RFC 1034 says that an alias ``should'' not point to another alias. In reality, however, if an administrator decides to set up www.espn.go.com as an alias for espn.go.com, he probably won't remember to change www.espn.tv---but users will kick and scream if www.espn.tv breaks. ``CNAME chains should be followed,'' RFC 1034 says.
Aliases, like gluelessness, force DNS clients to chew up time and memory. How many layers of aliases must a cache tolerate? Currently dnscache allows four levels of aliases. This seems to be enough for now, but will it be enough in the future?
I recommend that all CNAME records be eliminated. DNS should have been designed without aliases.
In practice, however, the ISP might instead use CNAME records. It makes 100.3.2.1.in-addr.arpa an alias for 100.cust37.3.2.1.in-addr.arpa, and similarly for 101 and 102; and then it delegates cust37.3.2.1.in-addr.arpa to the customer's DNS server. This is a valid configuration, although RFC 2317 says that some old versions of BIND can't handle it.
Why would an ISP want to add this extra layer of complication? Answer: With the simple approach, if the customer is running BIND, he'll have to put the 100 and 101 and 102 records in three separate files. With the complicated approach, the customer can put the records into a single file.

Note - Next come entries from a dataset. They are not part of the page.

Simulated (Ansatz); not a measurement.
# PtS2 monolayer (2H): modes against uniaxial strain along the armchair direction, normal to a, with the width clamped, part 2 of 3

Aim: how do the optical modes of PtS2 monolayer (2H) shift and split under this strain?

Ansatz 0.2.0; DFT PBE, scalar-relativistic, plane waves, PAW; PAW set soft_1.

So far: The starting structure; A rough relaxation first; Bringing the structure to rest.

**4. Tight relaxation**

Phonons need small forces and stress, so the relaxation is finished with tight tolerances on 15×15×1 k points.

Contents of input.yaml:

I recommend that, in this situation, the CNAME records be eliminated, and the customer upgrade to a better DNS server.
dnscache simply contacts a random server, to balance the load as effectively as possible. BIND keeps track of the round-trip times for its queries to each server, with various bonuses and penalties, and then sends all its queries to the ``best'' server.
Simulations show that the increasingly frequent .com server overloads (as of March 2000) could be caused by BIND's transmission strategy.
This procedure requires an incredible amount of bug-prone parsing for a very small amount of information. The underlying problem is that DNS was designed to declare information in a human-oriented format, rather than to support crucial operations in the simplest possible way.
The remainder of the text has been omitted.